Encanto manages to nail the aspects of being part of an immigrant family. You get a matriarch who suffered trauma and as a result, thinks that she needs to control every aspect of her family’s individual lives. We also have siblings that love each other but face unequal power dynamics, metaphorically and literally. You also have the one person that cannot keep their mouth shut. Dolores Madrigal is that person. She frustrated me while watching the movie.

Dolores messed up with her gift of superhearing. It is hard to ignore that fact on a rewatch. She tells the neighbor kids bluntly that Mirabel has no gift, and later tactlessly spills the beans about Bruno’s prophecy. This contributes to Abuela continuously isolating Mirabel and making her feel “other”. Then there are her actions later in the movie. Are they good intentions, or are they motivated by selfish pettiness?

Dolores’s Motives Aren’t Pure

Dolores is a gossip. She tries to be friendly to Mirabel but also excludes her as much as Abuela does, revealing to the neighbor kids that her cousin has no powers when Mirabel is sidestepping the subject. Later she lies to Mirabel that no one cares about the cracks growing, though Mirabel overheard her grandmother fretting about them. The one moment where one could argue that she’s being genuinely helpful is when she tells Mirabel that she feels sorry for their Uncle Bruno, who vanished under mysterious circumstances. But in the rest of the movie? She’s useless and harmful.

There is also the fact that Dolores is in love with the man that Abuela wants to marry Isabela, her cousin. Bruno once told her that her love would be just out of her sight. She ruins the engagement party by whispering around the table just as Mariano is about to formally propose to Isabela. Many viewers, including myself, interpreted that she didn’t give in to an anxiety attack but sabotaged the festivities out of the fear that Mariano would actually go through with it. She threw her own cousin under the bus for her benefit, knowing that Abuela and Isabela would scapegoat Mirabel. Cousin Antonio is the only one who helps out Mirabel actively when she needs a vision from Bruno.

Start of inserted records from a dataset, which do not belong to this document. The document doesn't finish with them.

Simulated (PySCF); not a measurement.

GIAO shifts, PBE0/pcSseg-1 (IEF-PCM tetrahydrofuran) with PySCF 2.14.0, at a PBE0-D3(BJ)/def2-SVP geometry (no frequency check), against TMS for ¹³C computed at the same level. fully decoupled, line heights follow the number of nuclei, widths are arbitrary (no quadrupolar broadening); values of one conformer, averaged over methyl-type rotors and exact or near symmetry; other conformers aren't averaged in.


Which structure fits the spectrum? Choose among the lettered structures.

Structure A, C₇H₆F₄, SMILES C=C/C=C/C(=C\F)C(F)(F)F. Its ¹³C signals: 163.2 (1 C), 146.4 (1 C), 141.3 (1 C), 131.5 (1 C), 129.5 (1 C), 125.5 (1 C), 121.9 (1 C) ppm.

You could argue, “Dolores didn’t mean it. She was stressed out.” Uh no, she meant it. After all, why was it easier for her to keep a secret that her uncle was living in the walls and starving himself so as to look after the cracks in La Casita? Dolores confirms that she always knew that Bruno was hiding in the walls, based on her verse in “We Don’t Talk About Bruno” and she leads Mirabel away from seeing Bruno dancing on the balcony above them.

There are some things that you do not do during an important family event. One of them is to toss your teenage cousin under the bus because of your impending heartbreak. Dolores is an adult who knows better; Mirabel is 15 and considered a child since she has to stay in the nursery after her gift never emerged. There was an unequal power dynamic even excluding the gifts, and only Mirabel’s parents try to offer comfort about being the black sheep. Dolores also never apologizes to Mirabel for this.

When The Karma Kicks In

For most of the movie, Dolores has a useless gift. It keeps her up at night because she can hear her cousins’ eyes twitching, and it makes her privy to secrets all around the town. No one has privacy in the house because of her big mouth. It’s implied no one trusts her to keep secrets, except maybe Bruno. They don’t exactly shun her, as her little brother Camilo impersonates her to get extra helpings of breakfast, but it’s not like anyone trusts her. She doesn’t have the confidence in Luisa that Mirabel does. People cringe when she indicates that she’s heard their secrets, and her eyes grow wide with horror.

Dolores despite knowing what it’s like to be othered says nothing when Abuela lashes out at Mirabel. She listens from a distance and when you would expect her to speak up, she doesn’t. You can make a drinking game out of every time this berating happens.

Then Mirabel disappears in the third act. La Casita has collapsed and used the last of its strength to protect Mirabel as she attempted to rescue the miraculous candle. She wanders off as her parents try to get help, and the whole family spends an entire night searching for her. Dolores cocks her ears but gets a saddened expression. The one time that her gift would have been useful is when it has vanished, along with the miracle. Karma is a bitch that she can’t even make things better after making them worse.

The movie ends with La Casita being rebuilt, and everyone working to fix their unintended emotional abuse toward Mirabel. Isabela shoves Mariano towards Dolores, who gets what she wants without apologizing to Mirabel for scapegoating her. He doesn’t mind that the rest of his life will have no secrets.

This wouldn’t be a problem, except that everyone else in the movie pays consequences for their actions. Isabela is forced to confront that unless she stands up for who she wants to be, her family will see her as a vapid golden child. Abuela has to step back and acknowledge she fudged it, with people working to include Mirabel instead of excluding and othering her.